HMS Cockchafer (1915)
In August and September 1926. Wanhsien, now known as Wanzhou District, is a port on the Yangtze River about 1,500 miles (2,400 km) upstream from Shanghai. The local warlord, Marshal Wu Pei Fu controlled the area and his local commander was General Yang Sen.
General Yang’s troops seized the British merchant ship, SS Wanhsien in August 1926, which belonged to the The China Navigation Company. The crew of Cockchafer heard the British crew calling for help and sent an officer and boarding party to Wanhsien to investigate. They found the ship occupied by 100 Chinese soldiers. The Navy party obtained the release of the ship after a heated argument.
On August 29, 1926, China Navigation Co. ship, the SS Wanliu suddenly made a U turn while a wooden boat full of Chinese soldiers, guns, bullets and allowances passed by. The wave caused by the movement of Wanliu capsized the wooden boat. 58 soldiers were drowned. Thousands of bullets, hundreds of guns and some allowances were lost. The Wanliu steamed upstream while the Chinese soldiers aboard attempted to capture the ship. They were unable to do so by the time the Wanliu reached Wanhsien where Cockchafer sent a boarding party to remove the soldiers.
The reports about the escape of the Wanliu reached General Yang whose troops captured SS Wanhsien again. The British officers were held aboard. Another British merchant ship SS Wantung was also captured. Chinese troops with artillery gathered on the shore. General Yang seized several of Cockchafer’s Chinese crewmembers who were ashore and one was killed in full view of the rest of the crew. Yang refused to negotiate with the commander of Cockchafer and the senior officer on the Upper Yangtze, commander of Widgeon headed for Wanhsien while Cockchafer remained at Wanhsien in a standoff with the overwhelming numbers of Chinese troops.
On 1 September 1926 Widgeon arrived at Wanhsien but negotiations did not go well and the rear admiral on the Yangtze decided that the matter would have to be settled by force. A British merchant ship, SS Kiawo, was camouflaged and armoured and manned by a naval crew gathered from Cockchafer, the light cruiser Despatch, Scarab and Mantis boarded Kiawo and she sailed on 4 September 1926.

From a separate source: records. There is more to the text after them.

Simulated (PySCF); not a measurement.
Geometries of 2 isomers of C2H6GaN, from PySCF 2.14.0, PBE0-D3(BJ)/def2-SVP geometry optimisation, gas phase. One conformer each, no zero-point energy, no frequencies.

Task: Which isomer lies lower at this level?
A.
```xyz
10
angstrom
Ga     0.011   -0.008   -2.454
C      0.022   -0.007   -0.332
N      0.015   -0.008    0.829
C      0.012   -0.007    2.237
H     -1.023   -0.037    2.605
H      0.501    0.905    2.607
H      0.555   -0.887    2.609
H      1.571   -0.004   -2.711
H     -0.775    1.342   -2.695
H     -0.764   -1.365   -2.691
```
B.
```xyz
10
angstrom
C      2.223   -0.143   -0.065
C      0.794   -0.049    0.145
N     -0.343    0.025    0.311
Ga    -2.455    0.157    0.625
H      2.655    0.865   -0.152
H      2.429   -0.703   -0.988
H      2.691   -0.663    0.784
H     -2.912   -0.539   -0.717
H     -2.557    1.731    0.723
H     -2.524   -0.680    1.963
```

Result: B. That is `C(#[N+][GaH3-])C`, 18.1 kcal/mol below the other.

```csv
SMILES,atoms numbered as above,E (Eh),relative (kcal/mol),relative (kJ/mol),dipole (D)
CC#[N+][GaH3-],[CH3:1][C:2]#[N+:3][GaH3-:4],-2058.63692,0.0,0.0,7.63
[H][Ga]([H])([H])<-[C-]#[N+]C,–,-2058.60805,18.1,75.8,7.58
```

In the evening of 5 September 1926 the Kiawo arrived in sight of Wanhsien. The plan was to board and re-take SS Wanhsien and SS Wantung. While Widgeon and Cockchafer would provide covering fire. Kiawo came under fire from the Chinese troops ashore. She came alongside Wanhsien and boarded under fire. The boarding party rescued the British seaman held onboard after fierce fighting.
In the meantime, Chinese troops onshore and aboard Wantung opened fire on Cockchafer and Widgeon which returned fire. The boarding party aboard SS Wanhsien suffered a number of casualties including the senior British officer from Despatch and Cockchafer’s sub-lieutenant who were killed. Having rescued the British merchant seamen onboard SS Wanhsien the attacking force retired to SS Kiawo. After an hour of fighting, the action was discontinued and the two merchant ships were abandoned. The British ships then retired having rescued the crews.
The British ships caused casualties of nearly a thousand Chinese civilians and soldiers in the Wanhsien Incident. Thousands of shops and homes were destroyed by shells. In the end, General Yang was pressured to release SS Wanhsien and SS Wantung.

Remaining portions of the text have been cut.